RL-OGM-Parking: Lidar OGM-Based Hybrid Reinforcement Learning Planner for Autonomous Parking

TL;DR

This paper introduces a hybrid reinforcement learning and rule-based planning system for autonomous parking that uses LiDAR-based occupancy grid maps to bridge the sim-to-real gap, demonstrating superior performance in both simulation and real-world tests.

Contribution

The paper presents a novel hybrid RL and rule-based parking planner utilizing LiDAR OGM to enable seamless real-world deployment and improved robustness over existing methods.

Findings

Outperforms pure rule-based and learning-based methods in experiments.

Effective in both simulation and real-world scenarios.

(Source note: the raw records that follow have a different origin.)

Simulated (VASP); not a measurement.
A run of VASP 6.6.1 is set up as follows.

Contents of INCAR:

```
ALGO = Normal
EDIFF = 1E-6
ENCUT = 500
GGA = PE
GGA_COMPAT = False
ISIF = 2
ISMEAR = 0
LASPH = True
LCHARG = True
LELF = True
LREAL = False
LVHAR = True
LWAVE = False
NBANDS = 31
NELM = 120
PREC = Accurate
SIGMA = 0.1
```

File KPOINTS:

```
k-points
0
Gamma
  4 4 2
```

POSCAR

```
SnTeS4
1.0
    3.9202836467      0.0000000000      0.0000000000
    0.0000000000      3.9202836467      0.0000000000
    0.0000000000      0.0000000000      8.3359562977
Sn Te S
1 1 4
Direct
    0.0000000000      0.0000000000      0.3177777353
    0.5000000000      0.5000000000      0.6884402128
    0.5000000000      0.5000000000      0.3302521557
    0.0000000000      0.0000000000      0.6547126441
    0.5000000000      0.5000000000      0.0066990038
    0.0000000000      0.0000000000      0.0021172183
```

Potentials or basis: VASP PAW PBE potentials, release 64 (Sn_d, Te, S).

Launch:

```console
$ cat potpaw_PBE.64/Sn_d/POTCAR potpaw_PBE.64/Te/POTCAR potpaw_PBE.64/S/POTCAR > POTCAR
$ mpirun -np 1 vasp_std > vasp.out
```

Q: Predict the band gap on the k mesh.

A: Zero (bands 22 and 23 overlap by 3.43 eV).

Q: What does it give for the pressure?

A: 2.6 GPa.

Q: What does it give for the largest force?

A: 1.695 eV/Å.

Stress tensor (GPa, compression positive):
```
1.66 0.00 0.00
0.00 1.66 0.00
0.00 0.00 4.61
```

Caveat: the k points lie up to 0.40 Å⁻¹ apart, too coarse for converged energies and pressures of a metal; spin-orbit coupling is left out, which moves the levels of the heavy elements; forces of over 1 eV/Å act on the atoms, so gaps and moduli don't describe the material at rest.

LiDAR OGM bridges the sim-to-real gap successfully.

Abstract

Autonomous parking has become a critical application in automatic driving research and development. Parking operations often suffer from limited space and complex environments, requiring accurate perception and precise maneuvering. Traditional rule-based parking algorithms struggle to adapt to diverse and unpredictable conditions, while learning-based algorithms lack consistent and stable performance in various scenarios. Therefore, a hybrid approach is necessary that combines the stability of rule-based methods and the generalizability of learning-based methods. Recently, reinforcement learning (RL) based policy has shown robust capability in planning tasks. However, the simulation-to-reality (sim-to-real) transfer gap seriously blocks the real-world deployment. To address these problems, we employ a hybrid policy, consisting of a rule-based Reeds-Shepp (RS) planner and a learning-based reinforcement learning (RL) planner. A real-time LiDAR-based Occupancy Grid Map (OGM) representation is adopted to bridge the sim-to-real gap, leading the hybrid policy can be applied to real-world systems seamlessly. We conducted extensive experiments both in the simulation environment and real-world scenarios, and the result demonstrates that the proposed method outperforms pure rule-based and learning-based methods. The real-world experiment further validates the feasibility and efficiency of the proposed method.